I hated everything about this. It took five months. I had to code the tool to make this and don't even know basic HTML. There was calculus for plants.
Trees oscillate at a particular frequency that fluctuates throughout the year. That's linked to unknown physiological processes and environmental cues. If we understand why by using accelerometers to measure their displacement, potentially you could hook a bunch of those up to a forest and passively monitor its health. Wildland firefighters could have Cybersen for trees.
This graph measures noise density, which fucks with data collection, on the Y axis and the frequency in hertz on the X. The blue line on top is the accelerometer the team had been using. The bottom red line is the only one I found after dozens of hours of searching non-standardised datasheets which came close to matching it on paper. Since trees oscillate in the sub-1Hz range which is well below what most cheap accelerometers measure, that dip from 0-1 is about a two order of magnitude improvement for the exact frequency range that the PI wanted to investigate.
I thought tree research would involve climbing trees and thinking about them real good. It isn't. It's all mathematics and coding and making motherboards. Science isn't as fun as cartoons said it would be even when you go into the interdisciplinary ones because you know you can't do mathematics or code.
This is really cool. Where can I read more about this? What does this graph say about tree health during the year?

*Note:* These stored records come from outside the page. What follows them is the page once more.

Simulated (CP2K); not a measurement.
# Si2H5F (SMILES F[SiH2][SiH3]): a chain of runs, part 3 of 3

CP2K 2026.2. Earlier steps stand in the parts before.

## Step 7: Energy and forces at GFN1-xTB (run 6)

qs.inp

https://royalsocietypublishing.org/rsif/article/16/155/20190116/87087/An-architectural-understanding-of-natural-sway
It's a pretty new field of forestry research. I'm a horticulturist so it's way outside of my expertise and I don't know much about it.
This graph was just comparing the two accelerometers on two similar 10m-tall trees. It only measured for a week and I used an arbitrary hour's data to generate the graph, which just shows the sensitivity of the accelerometers as they undergo similar windloads with similar canopies. When they do install this new chip, they'll get a cleaner reading of the really tiny vibrational shifts that correlate with something.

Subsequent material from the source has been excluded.